Dressage is Such a Slog

Does anyone else feel that way? I mean, I love dressage. It fits my type A personality really well, but I lived on my stupid circle for 3 weeks straight (I believe it's actually called, "a stupid fucking circle." Just doing endless transitions. Shaking him off the bit. Feeling like a failure. Keep going anyway. Being type A is probably WHY I can keep going.

I haven’t written anything lately because honestly, there’s nothing to write about. I ordered Penn’s new double, but I’m having some sizing issues so it’s not ready to be blog fodder yet. Other than that, I haven’t been doing anything with him except schooling him and putting hours in the saddle working on our homework from the lessons in my last post.

Maybe there's some self carriage out there?

I’ve been diligently working on Penn’s self-carriage. Walk/trot/walk/trot etc until the end of time. I’m sure we spend a lot of time walking… but it’s so damn hard! I am also applying more leg than I ever have before. Makes sense, I need to generate the energy for him to convert into shoulder lift. When he doesn’t listen to one leg, I keep digging in with it (or pony club kick it), and put a seatbone into it until he decides he’d rather leg yield away from it. But it never, ever goes away until he responds.

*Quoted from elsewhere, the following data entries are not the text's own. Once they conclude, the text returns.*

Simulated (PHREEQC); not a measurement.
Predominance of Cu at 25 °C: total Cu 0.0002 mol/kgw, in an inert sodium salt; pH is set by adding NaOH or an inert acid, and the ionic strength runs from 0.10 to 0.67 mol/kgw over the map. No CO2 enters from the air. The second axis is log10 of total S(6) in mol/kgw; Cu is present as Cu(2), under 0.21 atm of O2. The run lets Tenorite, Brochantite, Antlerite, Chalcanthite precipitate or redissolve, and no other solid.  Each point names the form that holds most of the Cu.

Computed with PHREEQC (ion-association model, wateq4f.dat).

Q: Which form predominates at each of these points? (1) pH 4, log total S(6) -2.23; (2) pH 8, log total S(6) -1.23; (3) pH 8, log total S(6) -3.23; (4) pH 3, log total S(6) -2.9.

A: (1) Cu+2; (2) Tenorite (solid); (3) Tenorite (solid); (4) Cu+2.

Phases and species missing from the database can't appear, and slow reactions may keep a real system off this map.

I remember to apply my leg first. Double what I think I actually need. I vibrate my hands. I make sure he stays on the bit. I vibrate my hands some more. I check him for self-carriage by giving a hand away, then giving the other away. I check for the topline of his neck to be blown up like a balloon. I check that my shoulders are up and back and I’m sitting on my tailbone.

Earning my bronze medal. Because at some point in my past, I didn't feel incompetent.

On the bit. Hold yourself. On the bit. Hold yourself. Repeat for eternity.

I am battling his ever shifting balance. Leg on. Put him back on the bit. Leg on, sit on my tailbone, and vibrate the hands because he fell on his shoulder and plowed down. Put him back on the bit.

The right lead canter broke almost immediately upon our return home from lessons. Like, it was completely gone. It was alarming, but the ability to trot to the right without flailing nonsense also disappeared at the same time, sooooo… tracking right was just screwed?

I’d ask for the right lead and for him to sit and carry himself. He’d take two or three strides and then do an awkward trot skip change to the left lead. Back to walk, ask again. I eventually got fed up with that nonsense and double leg pony club kicked him forward on the right lead. You can’t trot and change if you’re hand galloping! That seemed to help a lot- it made my leg a bit more meaningful.

This was super fun. Why can't working on self carriage be this fun?

It is such a SLOG. It isn’t fun for either of us. I feel like I’m going to the gym every day and lifting the same 10 pound weight for a half hour. No switching it up, just keep lifting it while waiting for it to get easier.

On the bright side, before I started all of this, I was panicking because I couldn’t do the 10m half circle to 10m half circle in 2-2 and 3-3 without him falling on his face or bulging or running off (or some combination of those). I have slowly started adding that back, and he’s much much better about it and has stopped flailing through it.

As much as I say this was a slog to get through, about 2 weeks into it, things starting looking up and we had more good in our rides than bad. By the end of week 3 (when it was time to go back for another round of lessons), I was actually happy and was having good rides that lasted about 20-25 minutes. Penn was rising to the occasion and trying so very hard. He's not always right or perfect, but he's giving 150% in every ride in the canter. I can feel the trot is going in the right direction to actually allow a good medium trot to develop.

Maybe we'll get a few more of these tri-color ribbons this year?
We did OK at second and third last year without much self carriage.
Managed to get a champion at each level at some point at recognized shows we went to!

In our last ride before lessons he was holding himself so well in the canter that I started mixing changes back in. The final set of changes I did went like this: tracking right on the circle, canter on the left lead. Flying change to the right lead (which he landed in a balanced canter!). Finish the circle, then go across the K-B diagonal and ask for the right to left change. Get that balanced and be straight on the next long wall, then for shits and giggles ask for the left to right change (which would change to the counter canter). He gave the 3rd change! He lasted a few strides before ending up in a heap when we hit the corner on his weaker lead in counter canter. But he got all the pats and love and we quit for the night. He tried so hard, gave zero sass, and had boring changes!

Next up, more lessons! Because that has become a goal, get down to visit GP Trainer more. I need more help these days since we're in new territory!

10 comments:

  1. I'm with you. It's a fun slog, but it's a slog. That's the point, you're either slogging or you're advancing up the levels too fast, I guess?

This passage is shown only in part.